Origins and derivatives of Octavien Dalvimart's collection of Turkish costume

Miller's The Costume of Turkey, 1802, has illustrations provided by Octavien d'Alvimart who travelled during four years starting in 1796 and was in Athens in 1797. He may have travelled further east.
Illustrations of military interest include:
Officers of the Grand Signior.
Ladle-bearer to the Janissaries.
Subaltern Officer of the janissaries.
An Officer of the Janissaries.
Two Janissaries in their dress of ceremony.
A Soldier.
An Inferior Officer of the janissaries.


A Spahi.
A Sailor.
Bostancji Bachi

A few illustrations have a more than coincidental similarity to illustrations of Ottomans circa 1790 from 'Costumes Turcs', an album previously owned by Heinrich Friedrich von Diez


A Female Dancer at Constantinople in Miller's The Costume of Turkey, 1802


Turkish female dancer, çengi, from 'Costumes Turcs' c.1790


A Dervise (dervish) of Syria in Miller's The Costume of Turkey, 1802



A Turkish man going to the Mecca Mosque, from 'Costumes Turcs' c.1790


Dervish, probably of the Mevlevi order in Miller's The Costume of Turkey, 1802

Mevlevi dervish, from 'Costumes Turcs' c.1790

There may be more but most of the items from the Diez album do not have images available from the British Museum.
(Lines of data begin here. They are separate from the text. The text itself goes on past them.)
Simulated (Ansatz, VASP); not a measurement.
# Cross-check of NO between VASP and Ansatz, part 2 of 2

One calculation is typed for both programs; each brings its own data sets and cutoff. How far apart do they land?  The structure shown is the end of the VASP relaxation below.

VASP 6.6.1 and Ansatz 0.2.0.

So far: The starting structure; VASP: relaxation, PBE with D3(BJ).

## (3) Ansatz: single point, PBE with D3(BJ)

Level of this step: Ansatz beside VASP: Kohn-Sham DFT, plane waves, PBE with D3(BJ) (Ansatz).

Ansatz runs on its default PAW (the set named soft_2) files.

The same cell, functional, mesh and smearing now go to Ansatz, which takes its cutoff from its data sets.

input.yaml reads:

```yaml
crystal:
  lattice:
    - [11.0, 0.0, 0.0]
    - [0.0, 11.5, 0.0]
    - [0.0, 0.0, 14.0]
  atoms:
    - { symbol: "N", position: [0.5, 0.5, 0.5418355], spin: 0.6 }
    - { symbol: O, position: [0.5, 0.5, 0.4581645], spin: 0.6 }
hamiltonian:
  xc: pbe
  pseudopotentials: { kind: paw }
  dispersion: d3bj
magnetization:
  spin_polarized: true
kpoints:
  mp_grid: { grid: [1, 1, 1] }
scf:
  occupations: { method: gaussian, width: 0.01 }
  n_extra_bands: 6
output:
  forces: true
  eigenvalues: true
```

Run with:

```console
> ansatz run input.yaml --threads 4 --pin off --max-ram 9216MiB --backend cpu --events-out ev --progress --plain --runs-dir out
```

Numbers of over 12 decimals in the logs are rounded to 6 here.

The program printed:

Figures like these were mass produced in Ottoman workshops for sale to tourists, and the number of images desired were ususally pasted in an album with captions. They were probably copied from a master set but the artists seem to have been allowed a measure of freedom with details and colours. This can be shown by the duplicates in the Ralamb Costume Book, 1657:


56. Greek woman


76. Greek woman



45. Sultan's groom


101. Sultan's groom



38. Khan of the Crimean Tatars


116. Khan of the Crimean Tatars


There are other pairs with similar costume but with differences in the pose.

A master set can be inferred by the similarities between different albums of similar date:
Military Illustrations of Ottomans from Peter Mundy's Album, A briefe relation of the Turckes, 1618
Military Illustrations of Ottomans from Hans Sloan's Album The Habits of the Grand Signor's Court, c.1620


Illustrations of Ottomans, engraved by F.H. Clark, in McLean's The Military Costume of Turkey, 1813, are usually attributed to Octavien d'Alvimart (Written by William Miller, from whom, through John Murray, Thomas McLean purchased the rights.)
They include some figures in the same costume as in Miller's The Costume of Turkey in new poses with a background added:
Capidgi Bachi.
Ladle Bearer.
Spahi.


Spahi

Octavien d'Alvimart is not mentioned in this book, instead it says "The subjects which compose this selection, have been furnished by the liberality of a gentleman, who had stored his portfolio during his residence at Constantinople."
Could this be a clue that d'Alvimart did not paint these, but instead collected them?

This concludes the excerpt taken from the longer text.